September 08, 2003

White, Yellow, and Orange -- It's Not Just For Breakfast Anymore!

While Stacey re-posted her touching tribute to her mother (My first memory of M.A. was her asking me to put the Santa Claus head on the lamp post -- in October.), I was stopping at Marc's getting Wrigley's Eclipse Polar Ice gum to feed her addiction. Withdrawal from Wrigley's Eclipse Polar Ice gum is frightening and becomes quite dangerous for those, meaning me, within throwing range.

There, right in front of me, as I walked past the cash machine, was the merchandise display of all merchandise displays, Nirvana in my mind, the Halloween candy display. And prominently featured was the best candy made on the inner planets, CANDY CORN. I know, I know -- this should not be so. It does not contain any chocolate but candy corn cannot be beat as the best -- I am sure that Consumer Reports has done so many tests on this kind of stuff that the Consumer Union does not even include candy corn in the testing, being, after all, far and away the best.

I have noticed that renegade candy corn makers have tried to improve upon the recipe by adding chocolate to the mixture, making the smallest, top layer the standard white, the next layer orange, of course, and the wide, bottom, chocolatey brown. This combination, while seemingly appealing to the great massive market of chocolate lovers, causes some strange mutation in the flavor of the candy corn.

I believe that the CCMU (Candy Corn Manufacturers of the Universe) has filed some kind of heavyweight trademark infringement suit, resulting in the white, orange, and brown abomination being termed, rather crudely, "Indian Corn." The stuff, the strange-tasting and worse-smelling white, orange, and brown amalgam has been proven to activate the gag reflex in infants -- I have seen it used in delivery rooms, mainly when the mothers have been under anesthesia and the infants are rather lethargic at birth.
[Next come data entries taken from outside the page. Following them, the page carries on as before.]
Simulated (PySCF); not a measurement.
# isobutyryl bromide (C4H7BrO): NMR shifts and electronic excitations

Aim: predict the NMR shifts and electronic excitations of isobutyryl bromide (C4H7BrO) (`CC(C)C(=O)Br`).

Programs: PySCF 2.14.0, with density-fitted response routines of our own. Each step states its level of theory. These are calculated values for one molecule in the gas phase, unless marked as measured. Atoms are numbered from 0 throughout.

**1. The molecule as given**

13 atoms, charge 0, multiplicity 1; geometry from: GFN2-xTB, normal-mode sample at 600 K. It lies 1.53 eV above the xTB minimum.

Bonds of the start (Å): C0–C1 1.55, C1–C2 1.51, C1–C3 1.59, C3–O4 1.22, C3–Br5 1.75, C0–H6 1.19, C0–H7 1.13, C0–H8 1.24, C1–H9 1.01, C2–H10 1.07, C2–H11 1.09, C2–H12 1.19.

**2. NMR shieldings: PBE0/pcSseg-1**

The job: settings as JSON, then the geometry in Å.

The only candy corn that has earned the right to be called "candy corn" is the white, orange, and yellow waxed confection. It actually has no flavor other than the sweetness apparently detected by the taste buds. The colors are totally artificial with nothing natural added; so, there is nothing to cause spoilage. And whether there is even any sugar in the candy is a matter of great debate. Some experts assert that candy corn is totally artificial.

Now, I actually detest candy corn fresh from the bag. Candy corn is, like a good Scotch, best when aged for many years in the open plastic bag it came in. This is a difficult thing to do inasmuch as tiny hands tend to find the candy corn and stick it in the tiny mouths attached to them. There is something about the richness of the white, orange, and yellow colors that attracts children, who will consume mass quantities of this sweet heaven.

So, finding aged candy corn is like finding fine aged Scotch, well, wherever my mother-in-law stayed (You know that the plural form of the noun is mothers-in-law, and I was going to say at her house; but I couldn't figure out if it's "mother's-in-law" or "mother-in-law's," the former seeming to be correct and the latter seeming to sound better. I couldn't find it in The Deluxe Transitive Vampire; so, c'est la guerre.).

The candy corn was 59 cents a bag -- and in the world of the candy corn connoisseur, into which very few are admitted, the cheaper the candy corn, the less it needs to age. Confection perfection.

Posted by Bill at September 8, 2003 09:31 PM
Comments

Honey. The bestest candy corn is made with honey.

Posted by: shell at September 8, 2003 09:40 PM

Once I colored some candle wax with magic marker and made it into a triangle. It was good.

"I have detailed files."

Posted by: Matt at September 9, 2003 12:46 AM

You have opened up a whole new aspect of your culture to me

Posted by: Anji at September 9, 2003 04:37 AM

do i detect a note of sarcasm about my mother???

Posted by: stacey at September 9, 2003 10:08 AM

Dont forget to floss Bill.

Posted by: Michelle at September 9, 2003 04:03 PM

You are so right about aged candy corn. Nothing better than finding an open bag of Halloween candy corn sometime between Thanksgiving and Christmas.

Posted by: TW at September 9, 2003 04:33 PM

Do you also eat those totally artificial, best-when-left-to-age, weirdly orange circus peanuts?